Hey Samuel,

thanks for your feedback!

On 8/22/2019 12:17 AM, Samuel Thibault wrote:
> The self-service giveback is currently not available for packages in the
> Failed state. I wonder if such a restriction is really useful.
> 
> The thing is: apparently only I do this, but I always set hurd-i386
> package build failures in the Failed state with the appropriate failure
> log lines, which are very helpful for sorting out the porting work
> (see https://people.debian.org/~sthibault/graph-top.txt), and packages
> maintainers have already told me they appreciate this, because I know
> well the hurd-i386 failures and can thus easily point out the actual
> problems to maintainers.
> 
> But if people can not giveback due to this even in cases where it's a
> transient failure or lagging dependency version, I'am afraid they will
> now not send a mail for giving back on hurd-i386, thinking that I have
> set the Failed state for a stronger reason than I actually meant.
> 
> Put another way, this restriction on the Failed state leads me to think
> I should rather stop setting packages in the Failed state, but then it's
> detrimental to the porting work triaging.

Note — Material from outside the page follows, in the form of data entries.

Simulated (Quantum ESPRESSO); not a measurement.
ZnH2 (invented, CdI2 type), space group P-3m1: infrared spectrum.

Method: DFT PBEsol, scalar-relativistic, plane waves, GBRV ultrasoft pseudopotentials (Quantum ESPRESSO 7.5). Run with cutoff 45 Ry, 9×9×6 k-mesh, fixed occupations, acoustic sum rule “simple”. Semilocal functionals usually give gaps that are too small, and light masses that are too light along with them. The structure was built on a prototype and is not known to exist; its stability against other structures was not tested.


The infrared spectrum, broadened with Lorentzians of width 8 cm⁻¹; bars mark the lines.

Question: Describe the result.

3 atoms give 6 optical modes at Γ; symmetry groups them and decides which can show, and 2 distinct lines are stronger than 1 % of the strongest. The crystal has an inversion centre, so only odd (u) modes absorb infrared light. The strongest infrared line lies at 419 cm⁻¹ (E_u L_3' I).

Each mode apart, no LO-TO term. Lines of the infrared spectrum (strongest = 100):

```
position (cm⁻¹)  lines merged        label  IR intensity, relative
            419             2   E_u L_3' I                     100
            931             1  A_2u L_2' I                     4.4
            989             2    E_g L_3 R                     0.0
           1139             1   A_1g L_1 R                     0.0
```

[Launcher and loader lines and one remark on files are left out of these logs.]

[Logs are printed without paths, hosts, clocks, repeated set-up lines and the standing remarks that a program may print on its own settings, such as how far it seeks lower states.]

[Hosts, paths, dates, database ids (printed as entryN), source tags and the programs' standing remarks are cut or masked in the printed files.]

I think I came from the point where Failed is a manually set state that
conveyed a meaning that we should not just erase, especially if we face
opportunistic give-backs. At the same time that sort of depends on the
frequency of the use of this feature.

Traditionally `Failed' was supposed to be for failure states that were
known to require another package upload. I guess what you are saying
here is that you'd also set Failed if another package is at fault. I can
relate to that, as expressive documented failure reasons are always
better than just log tails - if you have the time to add those annotations.

I also don't know if we have a good way of gauging consensus among
porters here. I added buildd-maintainers@ to bcc. Please chime in if you
have an opinion here.

In the end it's easy to do. I'm sympathetic to just allow it and see if
it actually causes trouble. AFAIK we also preserve the last failure
reason in the database and do not immediately wipe it out (TBC).

> Actually, even when the Fail state has been set manually on archs (e.g.
> a know bug affecting all archs), it would still make sense to allow
> maintainers to trigger the giveback when the bug is known to be fixed by
> another package upload.

I really do not want to check if someone is a package's maintainer if I
can avoid it. But then again this is also something that could
legitimately be done by the uploader of the other package anyway.